I don't really know where I am going with this. I am terribly behind on that writing project I mentioned some weeks ago, have (to be totally honest) made no progress on it since those last words written for it, and the goal of finishing it by the end of this month now seems increasingly delusional. If only I didn't love the social life so much, the not being home life so much, that not being alone with my thoughts (or forced to confront my lack thereof) life, I might be able to actually get going on these continually stated goals for my life. Rather I am going to this bar, to that party of a friend, to that show, to this gallery, to here, there, and back again with these limited few hours, continually seeking out the company of a friend, constantly, this neediness I have for friends and companionship and a person always there, someone to kill time with. Thinking a lot lately about what is important in life and less and less sure; sometimes I am convinced to pursue something other than a life hanging out with friends and being constantly stoned is cracked, that everything else is some perverse ambitiousness.
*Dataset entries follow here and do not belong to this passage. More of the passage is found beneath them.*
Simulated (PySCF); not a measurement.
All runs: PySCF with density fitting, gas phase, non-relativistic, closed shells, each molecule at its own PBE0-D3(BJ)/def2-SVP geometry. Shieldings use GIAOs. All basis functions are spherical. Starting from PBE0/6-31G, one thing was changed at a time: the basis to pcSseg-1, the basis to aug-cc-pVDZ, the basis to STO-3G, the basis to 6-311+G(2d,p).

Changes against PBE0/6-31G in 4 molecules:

But to be truthful, I am less and less sure of what I writing here tonight, increasingly saying ideas or phrases because I like the way they sound or the force that the argument has in my mind, the ability to stir something, and so for this reason, for a couple, chief among them tiredness, I am going to end these ramblings and head off toward my bed with my headphones where I may play a certain Elton John song on repeat as I drift off to sleep.

Thursday, April 9, 2009

spring

This past week has contained a fair amount of things. Spring seems to actually be here today, despite the brief occurrence of snow yesterday and the still often brisk temperatures. I am sitting in the New York Public Library's Rose Reading Room, one of the most beautiful spots in this city to sit at a computer and to think, only complicated by one's own short attention span and the seemingly smallness of my bladder. I came here, it being my day off, and me really trying to get on track with things that I tell myself I would like to do with my life, namely being a writer, but finding it increasingly difficult to write things other than diary entries (thus my presence here today on Livejournal as some way of distracting myself from the project I have actually set out for myself). I have this vision in my mind of a New York travel guide of my erotic imagination and I am having quite some difficulty in getting started with the project, despite it having been in the back of my mind for quite some months. I have a deadline set for myself of the end of April to be done with the major work for the project. The dream is a short little zine with an intro and then descriptions of a bunch of locations tied to my erotic memories. It is quite beautifully conceived in my mind; it is just writing the thing that seems to be quite difficult, the environment, the mood never seeming right for my purposes, me having trouble getting into the groove of stoking the fires of memories, bringing these things back to the surface, perhaps the better time is some gray day early in the morning, or late at night a bit drunk. Right now, however, it is a gorgeous spring day and reflection is the last thing my body, my mind, wants to do. I want to (and I intend to) wander this city, looking at the buds on trees, looking at people, and perhaps going to the thrift store to look at clothes. The project can wait until later today, until the sun goes down, and my mood approaches something close to the mood I should be in for this endeavor.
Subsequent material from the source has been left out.